First published in 1824 to great fanfare, Lord Byron's Don Juan is a comic reworking of the legend of the same name. In an amusing twist, Byron has Don Juan not as a womaniser, but as a man who easily falls prey to various seductresses. This single alteration gives Byron much opportunity for humour, being as Don Juan's plot is riddled with his affairs with many women.
At the opening of the text Byron famously mocks Robert Southey, a contemporary Romantic poet who held the esteemed title of Poet Laureate for three decades. The barbed verses mock and skewer what Byron viewed as inadequacies in his rival's form, which Byron himself liberally quotes and maligns.
On publication, Don Juan received a generally warm reception for its strident commitment to humour. Although the 'mock-epic' form had several precedents, Byron's efforts were praised for their creativity. Over the years the work would become recognised as one of the foremost achievements of Romantic-era poetry.
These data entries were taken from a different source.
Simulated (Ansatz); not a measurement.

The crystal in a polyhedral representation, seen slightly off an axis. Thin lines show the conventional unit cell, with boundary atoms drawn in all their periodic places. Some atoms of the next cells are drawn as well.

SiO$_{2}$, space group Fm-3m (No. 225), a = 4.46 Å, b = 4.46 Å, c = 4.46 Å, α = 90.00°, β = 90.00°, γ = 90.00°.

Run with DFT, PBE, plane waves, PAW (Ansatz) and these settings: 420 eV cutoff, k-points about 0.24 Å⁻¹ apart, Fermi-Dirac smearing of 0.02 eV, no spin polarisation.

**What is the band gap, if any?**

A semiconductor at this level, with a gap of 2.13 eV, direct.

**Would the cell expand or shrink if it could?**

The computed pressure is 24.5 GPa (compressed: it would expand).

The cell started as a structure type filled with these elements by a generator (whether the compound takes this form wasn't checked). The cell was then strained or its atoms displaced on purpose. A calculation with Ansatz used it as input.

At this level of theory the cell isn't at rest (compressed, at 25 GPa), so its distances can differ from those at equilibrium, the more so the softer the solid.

Don Juan was authored gradually over the course of several years, coinciding with many of Byron's own adventures and exploits around Europe and the Mediterranean. It is thought the changes of scenery and experience aided Byron in keeping the humour and plot fresh and varied. Although a famously fast writer, the seventeenth stanza of Don Juan was unfinished when Byron died in the spring of 1824, supporting the scholarly view that this epic work was incrementally expanded alongside many of the poet's other, shorter works of verse.